NeurIPS 2020

Passport-aware Normalization for Deep Model Protection


Review 1

Summary and Contributions: The paper encode the passport into the affine transformation parameters in Batch Normalization Layer for deep model IP protection. The method is generally applicable to most existing normalization layers and only needs to add another passport-aware branch for IP protection.

Strengths: (1) The idea of independent branch for passport-free for deployment and passport-aware for verification is novel, only the passport-free branch will be delivered to end-users to prevent malicious attack and there is no structure change in the target model for end-users. (2) Compare to [17], Since the method use a separate branch for passport-awareness, it does not need to modify all the BN layers in the target model as [17] did

Weaknesses: (1) The training cost is a least 2x time since two identical sized branch need to be trained.

Correctness: The claims and methods are correct.

Clarity: The paper is well-written and easy to understand

Relation to Prior Work: Yes, they compare the Relationship to [17], another BN based passport method.

Reproducibility: No

Additional Feedback:


Review 2

Summary and Contributions: This work deals with establishing ownership of a DNN, which is an important problem given resources and IP involved in training accurate models. The authors propose a passport-aware scheme by batch normalization which is implemented by an independent branch and learnable shift parameters. Such a design can improve the performance of the previous method. Extensive experiments demonstrate the effectiveness of the proposed method.

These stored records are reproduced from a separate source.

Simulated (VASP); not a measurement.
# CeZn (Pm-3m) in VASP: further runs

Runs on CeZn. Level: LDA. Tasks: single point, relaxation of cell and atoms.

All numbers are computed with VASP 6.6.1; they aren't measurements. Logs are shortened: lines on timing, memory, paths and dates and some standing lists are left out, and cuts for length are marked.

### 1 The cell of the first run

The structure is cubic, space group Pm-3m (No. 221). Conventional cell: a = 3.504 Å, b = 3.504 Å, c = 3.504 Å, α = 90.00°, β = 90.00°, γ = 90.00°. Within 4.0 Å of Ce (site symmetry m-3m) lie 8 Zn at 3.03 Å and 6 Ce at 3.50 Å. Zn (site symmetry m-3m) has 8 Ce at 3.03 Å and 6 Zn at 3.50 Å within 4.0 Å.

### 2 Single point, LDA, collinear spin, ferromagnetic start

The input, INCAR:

Strengths: The paper is well-organized and easy to follow. The method is new and differs from previous contributions. Extensive experiments are conducted to verify the effectiveness of the proposed method.

Weaknesses: The design of passport-aware branch seems to be similar to the Squeeze-and Excitation block [1] that is a popular module in network architecture area. Please provide any intuitions why the authors choose the transformation like in eq3. When comparing eq3 with eq4, the improvement of passport-aware normalization over eq4 seems a bit incremental. Moreover, the proposed scheme also introduces extra complexity in model parameters and network training. [1] Jie Hu, et al. Squeeze-and Excitation Networks, CVPR2018.

Correctness: The technical details of the article are basically correct. The motivation is valid.

Clarity: The writing quality is good. The authors clearly present the contributions of the paper.

Relation to Prior Work: To my best of knowledge, the related work section sec.3 is complete.

Reproducibility: Yes

Additional Feedback: There seen to be many normalization methods focusing on transformation on gamma and beta. It would be great if comparisons are provided.


Review 3

Summary and Contributions: This paper proposed a passport-aware normalization design by adding a new normalization branch beside the original norm. layer for IP protection. This work is an extension of [17] “Rethinking deep neural network ownership verification: Embedding passports to defeat ambiguity attacks”, by addressing the network structure change and model performance drop issues.

Strengths: Contributions clearly stated and validated.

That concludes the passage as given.